Configure Source Schema
This section explains how to configure a Source Schema in Data Fusion, including creating a new schema, reusing an existing one, and navigating between the Schema and Code views.
When configuring a File Source Collection, you must define how incoming file data is interpreted by Data Fusion. The Source Schema determines the structure, field names, and data types that downstream transforms and targets rely on.
Configure the Source Schema
In the canvas, Click Source (or Click to configure schema) on the canvas.
In the Configure Source Schema dialog:
- Choose Create New Source Schema, or
- Select Use an existing Source Schema to reuse one.
Option 1: Create a New Source Schema
Use this option when the incoming file structure is new or unique to this pipeline. You can use the inferred version from the server or manually create one.

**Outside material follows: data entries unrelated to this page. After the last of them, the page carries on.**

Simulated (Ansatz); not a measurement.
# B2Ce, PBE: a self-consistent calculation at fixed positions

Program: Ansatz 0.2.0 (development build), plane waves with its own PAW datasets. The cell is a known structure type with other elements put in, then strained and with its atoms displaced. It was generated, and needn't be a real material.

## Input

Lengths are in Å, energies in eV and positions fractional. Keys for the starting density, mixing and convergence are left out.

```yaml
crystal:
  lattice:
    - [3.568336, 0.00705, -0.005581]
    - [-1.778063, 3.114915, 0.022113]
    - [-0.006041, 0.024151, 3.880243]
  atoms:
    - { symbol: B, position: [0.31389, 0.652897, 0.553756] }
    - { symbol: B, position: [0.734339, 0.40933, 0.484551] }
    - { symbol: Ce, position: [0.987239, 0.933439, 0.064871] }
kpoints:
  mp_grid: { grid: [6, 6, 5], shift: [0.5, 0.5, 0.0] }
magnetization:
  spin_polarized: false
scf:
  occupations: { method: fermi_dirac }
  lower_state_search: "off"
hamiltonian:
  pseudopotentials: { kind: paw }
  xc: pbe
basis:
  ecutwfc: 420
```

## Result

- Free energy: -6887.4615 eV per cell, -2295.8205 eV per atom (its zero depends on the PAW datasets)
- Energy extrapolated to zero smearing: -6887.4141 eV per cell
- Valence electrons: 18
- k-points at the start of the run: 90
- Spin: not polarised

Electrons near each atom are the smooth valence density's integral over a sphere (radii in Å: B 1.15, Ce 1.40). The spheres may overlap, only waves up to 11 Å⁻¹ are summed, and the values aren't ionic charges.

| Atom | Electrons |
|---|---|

When Create New Source Schema is selected:
You define the schema directly in the UI by specifying:
- Column names
- Column aliases
- Data types
- Optional descriptions
Fields can be added incrementally using the Add Field action.
The schema is created as part of the pipeline configuration and becomes available for downstream transforms.
This option is recommended when:
- You are onboarding a new dataset.
- The file format does not match any existing Source Schema.
- You want full control over field definitions before ingestion.
You can switch to the Code tab at any time to:
- View the generated schema definition.
- Edit the schema directly in code.
- Validate the schema before saving.
Option 2: Use an Existing Source Schema
Use this option when the file data conforms to a schema that already exists in the application.
When Use an existing Source Schema is selected:
- You choose from a list of previously defined Source Schemas.
- The selected schema is applied directly to the Source Collection.
- No field-level editing is required during setup.
This option is recommended when:
- The file structure matches an existing dataset.
- You want consistency across multiple pipelines.
- The schema has already been validated and reused elsewhere.
You can still review the schema in the Code tab, but structural changes should be made carefully to avoid breaking dependent pipelines.
Schema vs Code Tabs
The Source Schema configuration supports two complementary views:
Schema tab
A guided, form-based interface for defining or reviewing fields and data types.
Code tab
A code editor for advanced users who want to:
- Inspect the full schema definition
- Make precise edits
- Validate before saving
Both views operate on the same underlying schema definition and stay in sync.
Key Takeaway
Whether you create a new Source Schema or reuse an existing one, the goal is the same: ensure that file data is consistently structured before it flows into transforms and targets. Choosing the right option upfront helps reduce rework and ensures smoother downstream pipeline configuration.